Keegan Bradley had the Twitter-verse in a twist during Sunday night’s Northern Trust Open finale. But it was not the 54-hole co-leader’s coughing up the advantage and losing, along with Phil Mickelson, to playoff winner Bill Haas that had TV viewers gagging; it was the 2011 PGA champ’s nasty habit of hocking up a few gobs of slobber during his pre-shot routine that caused a flurry of messages decrying what one tweep termed “Phlegm-gate.”
To be fair, Bradley was not the only golfer in the field last week who gave Riviera Country Club the look and feel of a major league baseball game — without all the incessant scratching and adjusting. Golf Channel and CBS cameras caught Dustin Johnson and Pat Perez discharging a few juicy tidbits as well.
Spitting is hardly a new phenomenon practiced by golf’s new breed. Tiger Woods gets a regular skewering for watering the greens with his spittle, and who can forget Sergio Garcia’s particularly repugnant display of frustration when he left his calling card at the bottom of the 13th hole at Doral in 2007?
But Bradley’s constant spraying, combined with the bazillion practice swings he made before finally taking a swipe at the ball, was just too much for many observers.
“I must say I do like young Bradley’s pre shot routine,” tweeted someone pretending to be BBC commentator Peter Allis, “twitching and spiting like labrador on acid.”
Canadian scribe Bob Weeks wondered whether Bradley’s drooling had run afoul of the Rules of Golf. “If Keegan Bradley horks in the bunker and his loogie lands in the sand,” posited @Bobatscoregolf, “is that a penalty for grounding?
Karen Stupples, an LPGA Tour golfer from England, weighed in as well. “its just disgusting,” tweeted @Kstupples, “and really no need for it!”
And when one of Bradley’s globs trickled down his shirt and never made it to the turf, a member of the Twitterati earned Tweet of the Night honors by opining that last year’s Rookie of the Year “spitslikeagirl!”

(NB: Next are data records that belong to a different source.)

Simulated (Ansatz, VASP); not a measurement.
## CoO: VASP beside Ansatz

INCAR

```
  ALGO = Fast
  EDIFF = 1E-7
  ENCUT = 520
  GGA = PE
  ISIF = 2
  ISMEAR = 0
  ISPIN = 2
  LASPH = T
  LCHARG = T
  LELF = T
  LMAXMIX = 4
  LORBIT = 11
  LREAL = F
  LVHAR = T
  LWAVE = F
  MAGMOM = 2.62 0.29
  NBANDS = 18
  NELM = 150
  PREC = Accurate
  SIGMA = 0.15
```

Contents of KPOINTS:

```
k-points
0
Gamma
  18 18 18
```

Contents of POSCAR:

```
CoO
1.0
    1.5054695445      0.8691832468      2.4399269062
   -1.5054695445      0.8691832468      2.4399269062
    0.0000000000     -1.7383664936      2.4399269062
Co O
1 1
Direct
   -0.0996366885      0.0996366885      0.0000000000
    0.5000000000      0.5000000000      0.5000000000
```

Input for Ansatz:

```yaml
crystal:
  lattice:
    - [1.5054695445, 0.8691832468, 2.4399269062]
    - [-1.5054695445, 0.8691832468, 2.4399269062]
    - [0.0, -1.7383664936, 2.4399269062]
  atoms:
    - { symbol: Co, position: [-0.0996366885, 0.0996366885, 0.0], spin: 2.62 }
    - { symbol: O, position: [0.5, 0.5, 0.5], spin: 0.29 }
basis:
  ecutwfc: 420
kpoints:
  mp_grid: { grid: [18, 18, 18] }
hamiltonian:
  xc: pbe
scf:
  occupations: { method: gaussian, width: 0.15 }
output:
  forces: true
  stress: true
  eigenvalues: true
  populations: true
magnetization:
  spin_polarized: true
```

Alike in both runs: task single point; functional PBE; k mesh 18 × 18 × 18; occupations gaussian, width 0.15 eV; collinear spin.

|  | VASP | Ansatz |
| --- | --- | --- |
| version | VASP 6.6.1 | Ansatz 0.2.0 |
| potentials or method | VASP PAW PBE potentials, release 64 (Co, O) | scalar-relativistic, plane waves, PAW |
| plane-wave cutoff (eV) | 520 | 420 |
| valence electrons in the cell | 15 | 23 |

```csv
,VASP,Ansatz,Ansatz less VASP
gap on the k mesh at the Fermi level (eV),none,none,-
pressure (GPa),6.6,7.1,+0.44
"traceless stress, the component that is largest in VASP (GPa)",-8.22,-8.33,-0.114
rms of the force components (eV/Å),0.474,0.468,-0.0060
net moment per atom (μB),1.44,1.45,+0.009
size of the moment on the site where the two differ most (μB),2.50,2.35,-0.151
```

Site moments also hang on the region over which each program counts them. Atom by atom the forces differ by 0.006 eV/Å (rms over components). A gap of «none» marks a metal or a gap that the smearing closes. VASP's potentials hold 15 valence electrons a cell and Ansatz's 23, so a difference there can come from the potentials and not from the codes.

We’ll never know what, if anything, PGA officials plan to do about the drooling epidemic that’s rampant on the tour, but Bradley may be hearing from one outspoken spectator who told the world he was not amused by what he saw flying from the lips of Pat Bradley’s nephew.
“I’m amazed he’s got spit still left,” CBS analyst Gary McCord said as Bradley readied his bunker shot on the second playoff hole. “There it is again. I’m going to talk to Keegan about the spitting.”